In a recent column, I detailed some of the history of the Confederate monument in Forsyth Park. In Sunday’s paper, Dash Coleman reported further on the monument’s history and explored other important issues.
Less than two months have passed since Mayor Eddie DeLoach called on city officials to explore ways to “expand the story” of the Confederate monument, but several key themes have already emerged.
For starters, we should remember that Savannah’s Confederate monument was erected by grieving citizens, who began raising money in the immediate aftermath of the Civil War. In other words, the memorial in Forsyth Park seems different in important ways from the many Confederate memorials that were erected long after the war, often as symbolic statements supporting racial segregation.
At the same time, while the monument in Forsyth might have been on the southern fringe of the city in 1879, it is now one of the city’s most prominent memorials. Forsyth Park is a favorite destination for both locals and tourists, and the sheer scale of the monument suggests greater importance than the other memorials on the Bull Street axis. What does that say to us today?
There hasn’t been much public discussion – at least not yet – about the busts of two Confederate officers that flank the larger memorial. Those statues were added decades later after being moved from a square to make room for another monument. The specificity of those memorials seems at odds with the funereal quality of the larger monument, which is dedicated simply to “the Confederate dead.”
Mayor DeLoach’s early statements about the memorial and the public reaction to them suggest that city officials might ultimately recommend adding elements to the monument, which doesn’t have a historical marker or any other explanatory text.

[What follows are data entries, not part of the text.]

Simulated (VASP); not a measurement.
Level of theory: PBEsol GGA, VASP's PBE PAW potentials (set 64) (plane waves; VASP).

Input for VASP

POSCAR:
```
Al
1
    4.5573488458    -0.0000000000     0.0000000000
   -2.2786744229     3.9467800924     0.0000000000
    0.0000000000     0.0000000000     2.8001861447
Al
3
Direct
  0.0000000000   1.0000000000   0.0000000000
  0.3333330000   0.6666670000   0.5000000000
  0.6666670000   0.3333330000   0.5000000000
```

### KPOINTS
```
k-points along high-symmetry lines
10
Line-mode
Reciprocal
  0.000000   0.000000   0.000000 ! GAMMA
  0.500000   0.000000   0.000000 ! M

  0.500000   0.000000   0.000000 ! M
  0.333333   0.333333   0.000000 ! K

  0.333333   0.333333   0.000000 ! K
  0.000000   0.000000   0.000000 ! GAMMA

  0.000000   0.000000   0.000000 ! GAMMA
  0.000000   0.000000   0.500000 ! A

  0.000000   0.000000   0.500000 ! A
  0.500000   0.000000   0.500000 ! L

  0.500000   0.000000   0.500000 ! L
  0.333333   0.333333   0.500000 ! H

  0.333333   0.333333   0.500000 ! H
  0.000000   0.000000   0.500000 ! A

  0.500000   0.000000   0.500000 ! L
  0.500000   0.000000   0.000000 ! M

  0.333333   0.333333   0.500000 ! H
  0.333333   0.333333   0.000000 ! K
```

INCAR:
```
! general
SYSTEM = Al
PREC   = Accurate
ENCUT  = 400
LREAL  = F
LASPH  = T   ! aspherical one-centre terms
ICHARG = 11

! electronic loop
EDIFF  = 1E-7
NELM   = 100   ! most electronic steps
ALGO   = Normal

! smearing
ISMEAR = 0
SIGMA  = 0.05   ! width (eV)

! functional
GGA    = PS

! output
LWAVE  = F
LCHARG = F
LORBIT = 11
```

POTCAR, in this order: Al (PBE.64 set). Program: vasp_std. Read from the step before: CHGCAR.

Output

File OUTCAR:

There is a broader backdrop to these discussions. Savannah has a number of monuments and important sites honoring black history, and there are laudable ongoing efforts to tell a more inclusive story of the city, but it seems clear that there is more work to be done – much more.
In 2014, Ron Stodghill wrote in the New York Times: “A visitor could easily spend a week sauntering along the city’s haunting boulevards and leave without a clue about the essential role Georgia’s oldest African-American community has played here.”
Many Savannahians were upset by some of the details in the lengthy article, but it’s hard to dismiss Stodghill’s thesis.
Solutions, however, are difficult, especially considering the cost of adding new monuments and maintaining old ones. As Eric Curl reported recently, we have 32 monuments that are “high priority” for repairs, including the Confederate memorial in Forsyth.
I will certainly return to some of these issues as the public discussion continues and concrete proposals are made.